Hi Folks — This eyhtefbrtb
story comes to us from Australia, where the federal government is telling child protective workers to consider — and classify — kids who “often” hurt themselves as at a “high risk of neglect.” “Accident-prone children might be the victims of poor parental supervision,” is how AdelaideNow sums the reasoning up. Thus, anyone treating (or seeing?) bruised or clumsy kids is told to assess the role that parental supervision — or lack thereof — played, even in minor accidents.
The theory behind this isn’t bad. It’s true that severely neglected children, especially young ones, may be hurting themselves because their parents are (as this study suggests) totally out of it, on drugs, or passed out on the couch.
But I have to think this call for scrutiny and immediate suspicion would have a chilling effect on any parents ready to let their kids have some Free-Range, old-fashioned fun and independence — like riding a bike, or climbing a tree. If a kid wipes out on his bike one week, bonks his head on a branch the next, is he a lovingly tended child with parents who believe kids can (and even should) endure a couple bruises? Or is he a neglected child? And how can we be sure the evaluator will be able to tell the difference?

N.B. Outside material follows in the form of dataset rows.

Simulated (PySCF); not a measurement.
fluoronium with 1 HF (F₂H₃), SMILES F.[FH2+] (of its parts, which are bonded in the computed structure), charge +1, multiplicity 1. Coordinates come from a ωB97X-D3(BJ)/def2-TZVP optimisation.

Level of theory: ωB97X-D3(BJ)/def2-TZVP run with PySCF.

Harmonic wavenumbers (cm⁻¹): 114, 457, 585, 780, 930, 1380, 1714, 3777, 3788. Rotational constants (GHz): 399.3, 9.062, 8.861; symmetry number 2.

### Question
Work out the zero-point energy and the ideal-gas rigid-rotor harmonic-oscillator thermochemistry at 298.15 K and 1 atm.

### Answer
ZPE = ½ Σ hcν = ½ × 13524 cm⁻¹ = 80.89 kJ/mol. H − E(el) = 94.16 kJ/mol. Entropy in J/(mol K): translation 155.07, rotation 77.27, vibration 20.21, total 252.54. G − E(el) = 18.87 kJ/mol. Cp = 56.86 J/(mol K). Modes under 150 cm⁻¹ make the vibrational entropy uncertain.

Or even believe there IS a difference?
My fear is not so much that the authorities will mistake normal childhood injuries for the negligence endured in the home of severely drug-addled parents. I fear that, increasingly, normal childhood injuries won’t be considered normal anymore, period. So any kid sustaining them will automatically be considered neglected, because why weren’t the parents right behind him on that tree, or standing under it with a safety net?
The New South Wales Children’s Commissioner quoted in the aritcle, Megan Mitchell, said, “I don’t think we can expect parents to be super-parents but they need to know what their child is doing as best they can.”
What the heck does that mean? Is it enough to know my kid is playing outside and will be home by dinner? Or should I know every activity he will be participating in from 10 a.m. till 6 on a Saturday, including that he’s going to jump off a swing at 12:16? The commissioner went on to say that she would “hope” that prosecuting parents “would be reasonably rare and that people in authority would establish a relationship with the families and then make a good judgment about whether there is a real problem or not.”
But where we see no problem, the authorities could. And the authorities have…authority. Therein lies the problem. – L.